This week a fightback began in support of European Commission effort’s to redraw corporate governance so it promotes sustainability.
In an open letter, business luminaries such as former Unilever chief executive Paul Polman, PwC global chair Bob Moritz and International Corporate Governance Network CEO Kerrie Waring—as well as list of academics from around the world—offer their support to the Commission after a study at the heart of its current reform campaign came under a barrage of criticism.
Led by South African corporate governance icon Prof Mervyn King, the letter calls on business to back reform efforts because “incentives” at the centre of many current governance models often prevent corporate leaders from acting on sustainability issues.
“Unless and until the systems of corporate governance are reformed to reflect these challenges, they will act as countervailing forces against achieving sustainability objectives,” the letter says.

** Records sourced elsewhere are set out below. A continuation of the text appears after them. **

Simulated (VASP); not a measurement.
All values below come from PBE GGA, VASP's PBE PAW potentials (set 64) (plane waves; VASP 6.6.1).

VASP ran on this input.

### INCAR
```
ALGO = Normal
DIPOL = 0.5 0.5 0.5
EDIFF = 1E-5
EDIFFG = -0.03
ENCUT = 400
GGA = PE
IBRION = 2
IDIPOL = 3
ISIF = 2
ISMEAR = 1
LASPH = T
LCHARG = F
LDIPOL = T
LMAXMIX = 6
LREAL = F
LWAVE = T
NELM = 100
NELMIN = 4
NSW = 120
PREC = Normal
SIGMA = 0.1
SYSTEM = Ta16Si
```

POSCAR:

It adds: “This is not simply about business adopting sustainability reporting or strategy, but about corporate governance systems redirecting focus towards how companies create and preserve value—for themselves and their stakeholders.”
The commission’s consultation was launched in November proposing mandatory human rights due diligence and new obligations on company directors to balance the “interests of all stakeholders”.
The move followed publication of a report compiled by EY for the commission which claimed short-term thinking was still rife among business leaders in Europe.
“Short-term time horizons that fail to capture the full extent of long-term sustainability risks and impacts could amount to overwhelming environmental, social and economic consequences for companies, shareholders, investors and society at large,” the report said.
But there then came a backlash claiming EY’s report and its methodology contained “deep flaws”.
The first—and perhaps most significant—came from four Harvard academics, who argued the report confuses the definition of the problem. In focusing on the issue of “short-term” business thinking, they say the report “conflates” timeframes with problems stemming from “externalities” and the “distribution” of benefits. “No EU policymaker should rely on this report,” they added.
‘Now is the time for this to change’
This week Richard Howitt, a former MEP and former chief executive of the International Integrated Reporting Council, rounded on critics and offered his support for the letter’s signatories and the European Commission’s reform agenda.
“It strikes me as odd that critics seem more concerned with the methodology through which ‘short-termism’ is defined in the study, rather than its devastating consequences for our world and the action needed to change this,” he writes.
He adds: “For those of us who have advocated genuine integration of sustainability in business model, strategy and reporting, the fact that financial performance is considered a ‘first order’ issue in corporate governance while sustainability is relegated as a subsidiary concern, will always be an obstacle to success.
“As some of the world’s foremost voices in corporate governance are saying today, now is the time for this to change.”